4.5 Subscriber agrees that it shall not (whether directly or through the use of any software program) create a database in electronic or structured manual form by regularly or systematically downloading and storing all or any part of the Deliverables. No part of the Deliverables may be reproduced or stored in any medium, nor any of its pages or parts thereof be transmitted or disseminated in any electronic or non-electronic format, nor included in any public or private electronic retrieval system without the prior written permission of SRIC , such permission to be in the sole and absolute discretion of SRIC. Upon termination, all copies of the Deliverables will be destroyed, whether in electronic or paper form, or any other form. Violation of this Section 4.5 will be deemed a material breach of the Agreement entitling SRIC to remedies under Section 8.1 of this Agreement. This provision shall survive termination of this Agreement.

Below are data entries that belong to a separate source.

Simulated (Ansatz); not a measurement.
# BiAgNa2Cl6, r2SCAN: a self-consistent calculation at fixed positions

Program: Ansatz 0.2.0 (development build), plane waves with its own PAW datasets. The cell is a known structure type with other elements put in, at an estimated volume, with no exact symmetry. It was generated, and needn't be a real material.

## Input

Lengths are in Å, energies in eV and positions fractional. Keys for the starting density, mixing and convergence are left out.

5. Warranties and Indemnity.
5.1 SRIC warrants that: (a) Subject to Section 5.3, SRIC will prepare the Deliverables in a competent and professional manner, using appropriately skilled, experienced and qualified personnel, (b) SRIC has all necessary rights, licenses, authorizations and permits required to provide the Deliverables under this Agreement, and (c) subject to Sections 5.3, and 5.6 and to the extent possible, SRIC warrants that Internet access to the Deliverables will be available to Subscriber 24 hours a day. SRIC does not, however, guarantee continuous or uninterrupted Internet access to the Deliverables and Subscriber acknowledges that the reliability and availability of the Internet are matters beyond SRIC's control.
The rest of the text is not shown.